Whoever received the Best Director Oscar this year will become a first-time winner.
The Academy’s directors branch has nominated two stalwarts of the indie world — Wes Anderson and Richard Linklater — for the very first time, introduced into the club Norwegian filmmaker Morten Tyldumfor his first English-language feature and also welcomed back Alejandro G. Inarritu and Bennett Miller, each of whom has been nominated in the category once before (but has never won).
This year, there are eight films nominated for best picture, but only four of them were coupled with nominations for their respective directors.
Best Picture helmers who didn’t make the final cut included The Theory of Everything‘s James Marsh and Whiplash‘s Damien Chazelle.
The fact that Selma‘s Ava DuVernay wasn’t included triggered protest since her fans were hoping to see her make history as the first African-American woman nominated for best director.
And though American Sniper picked up five nominations in addition to best picture, Clint Eastwood, a two-time Oscar winner for best director, who was nominated by the Directors Guild of America, was omitted as well.
Alejandro G. Inarritu, Birdman
“It was absolutely unconventional,” 51-year-old director Inarritu says of making Birdman. “The process was insane.”
That process involved shooting every scene of the movie — some as long as 20 minutes — in one take, then stitching those scenes together in ways that make the film feel as if it’s unfolding in real time on the screen.
It was a maddeningly complex task, even for a filmmaker of Inarritu’s skill and stature. Inarritu became the first Mexican filmmaker to be nominated for the best directing Oscar for 2006’s Babel.
The film required merciless focus and endless patience: “Bending time and space — those are natural tools of cinema. But when you can’t count on those tools, when you try to write a script without them, it’s like trying to write without commas. You can get lost in an ocean of possibilities. We had to invent and explore and fail many times in order to know what we had to learn.”
The risks for Inarritu were enormous, but he ignored warnings from the late Mike Nichols, who told him he was courting disaster. “Normally, I can count on six months of a luxurious, rational process in the editing room, manipulating, polishing or hiding my shit,” he says. “But I couldn’t do that here. … It’s like a live concert. You can’t fix it, so if you f— it up, everything goes nuts. Everything you see in the film is real, and everyone is treading water.”

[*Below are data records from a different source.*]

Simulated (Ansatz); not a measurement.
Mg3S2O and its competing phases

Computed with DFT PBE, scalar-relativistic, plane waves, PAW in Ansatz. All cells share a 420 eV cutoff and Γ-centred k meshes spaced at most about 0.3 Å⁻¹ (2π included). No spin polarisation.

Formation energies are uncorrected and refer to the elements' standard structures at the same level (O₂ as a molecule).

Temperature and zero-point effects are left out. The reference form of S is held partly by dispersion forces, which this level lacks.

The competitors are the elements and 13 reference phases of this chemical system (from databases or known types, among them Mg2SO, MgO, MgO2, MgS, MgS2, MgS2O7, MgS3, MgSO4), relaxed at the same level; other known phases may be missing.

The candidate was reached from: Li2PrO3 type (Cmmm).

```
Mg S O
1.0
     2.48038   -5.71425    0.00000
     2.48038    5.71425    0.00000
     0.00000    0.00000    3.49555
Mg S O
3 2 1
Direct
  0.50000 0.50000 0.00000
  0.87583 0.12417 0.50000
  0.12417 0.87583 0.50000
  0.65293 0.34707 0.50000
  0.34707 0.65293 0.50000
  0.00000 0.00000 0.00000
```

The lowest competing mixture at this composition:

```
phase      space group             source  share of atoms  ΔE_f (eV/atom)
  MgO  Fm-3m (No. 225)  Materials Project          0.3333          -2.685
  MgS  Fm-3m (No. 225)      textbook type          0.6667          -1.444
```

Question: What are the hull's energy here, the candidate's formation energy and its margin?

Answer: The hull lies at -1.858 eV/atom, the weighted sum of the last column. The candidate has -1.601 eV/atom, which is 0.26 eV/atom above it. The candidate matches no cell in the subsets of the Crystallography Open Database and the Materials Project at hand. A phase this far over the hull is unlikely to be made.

When Miller, 48, first learned of millionaire John du Pont, who more or less adopted the U.S. Olympic wrestling team, including brothers Mark and David Schultz, he says, “I became fascinated with what it was he imagined he was doing and what these guys’ understanding was. And how does it end up in murder?” Mark Schultz, played by Channing Tatum, initially applauded the film, then lashed out at Miller in December, saying the movie had destroyed his name and reputation. He recanted Jan. 17, apologizing to Miller and calling the film “a miracle.” But the director already knew the risks of bringing real lives to the screen. After 2005’s Capote, for which he also was nominated for best director, he received a letter from Harper Lee(portrayed in that film by Catherine Keener), who told him a lot of what was depicted onscreen hadn’t happened the way it was presented, but “the film told the truth about Truman.” And, says Miller, “That shook me. As a filmmaker, you want people to get what you do.”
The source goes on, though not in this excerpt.